Home > Tech > Content

Hystrix Thread Pool Configuration: Mechanics, Behavior, and Safe Settings

Tech Apr 12 26

Hystrix 1.5.18 is assumed for all code and behavior in this document.

Command/thread-pool assignment and isolation

With execution.isolation.strategy = THREAD, HystrixCommand.run executes on a worker thread instead of the caller’s thread. Concurrency is bounded by the thread pool selected for that command; with SEMAPHORE isolation, concurrency is bounded by a semaphore count and the command runs on the caller thread.

Multiple commands can share a pool or use separate pools. Pool selection follows this precedence:

HystrixThreadPoolKey (if explicit set)
HystrixCommandGroupKey (fallback when no pool key is provided)
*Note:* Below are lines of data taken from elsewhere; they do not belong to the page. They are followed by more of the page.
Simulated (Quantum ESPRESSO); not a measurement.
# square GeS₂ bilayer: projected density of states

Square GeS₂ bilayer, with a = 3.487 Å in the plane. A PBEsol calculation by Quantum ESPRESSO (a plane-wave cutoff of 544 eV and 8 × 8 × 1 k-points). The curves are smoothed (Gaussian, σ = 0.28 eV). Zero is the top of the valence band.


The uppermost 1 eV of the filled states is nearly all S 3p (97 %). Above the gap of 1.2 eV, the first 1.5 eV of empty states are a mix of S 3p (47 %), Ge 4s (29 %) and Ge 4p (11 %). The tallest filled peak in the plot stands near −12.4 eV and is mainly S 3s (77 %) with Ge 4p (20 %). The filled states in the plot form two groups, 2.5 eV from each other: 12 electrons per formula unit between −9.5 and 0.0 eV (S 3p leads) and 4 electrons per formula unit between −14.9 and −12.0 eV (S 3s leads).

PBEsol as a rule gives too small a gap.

That decision is made when initializing the pool key:

private static HystrixThreadPoolKey initThreadPoolKey(
    HystrixThreadPoolKey explicitPoolKey,
    HystrixCommandGroupKey groupKey,
    String runtimeOverrideKey) {
  if (runtimeOverrideKey != null) {
    return HystrixThreadPoolKey.Factory.asKey(runtimeOverrideKey);
  }
  if (explicitPoolKey != null) {
    return explicitPoolKey;
  }
  return HystrixThreadPoolKey.Factory.asKey(groupKey.name());
}

A single HystrixThreadPool instance is created per unique key (name), guarded by a ConcurrentHashMap:

/* package */ final class HystrixThreadPoolFactory {
  private static final ConcurrentHashMap<String, HystrixThreadPool> POOLS = new ConcurrentHashMap<>();

  /* package */ static HystrixThreadPool get(HystrixThreadPoolKey key,
                                             HystrixThreadPoolProperties.Setter props) {
    String k = key.name();
    HystrixThreadPool pool = POOLS.get(k);
    if (pool != null) {
      return pool;
    }
    synchronized (HystrixThreadPoolFactory.class) {
      return POOLS.computeIfAbsent(k, __ -> new HystrixThreadPoolDefault(key, props));
    }
  }
}

Thread-pool knobs in Hystrix

coreSize: target number of worker threads kept alive
maximumSize: upper bound on threads (effective only if allowMaximumSizeToDivergeFromCoreSize is true)
allowMaximumSizeToDivergeFromCoreSize: enables maximumSize > coreSize
keepAliveTimeMinutes: idle timeout for threads in excess of coreSize
maxQueueSize: capacity of the backing queue; negative or zero disables queuing
queueSizeRejectionThreshold: effective rejection watermark; tasks are rejected when the current queue size reaches this threshold (allows dynamic tuning even when maxQueueSize is fixed)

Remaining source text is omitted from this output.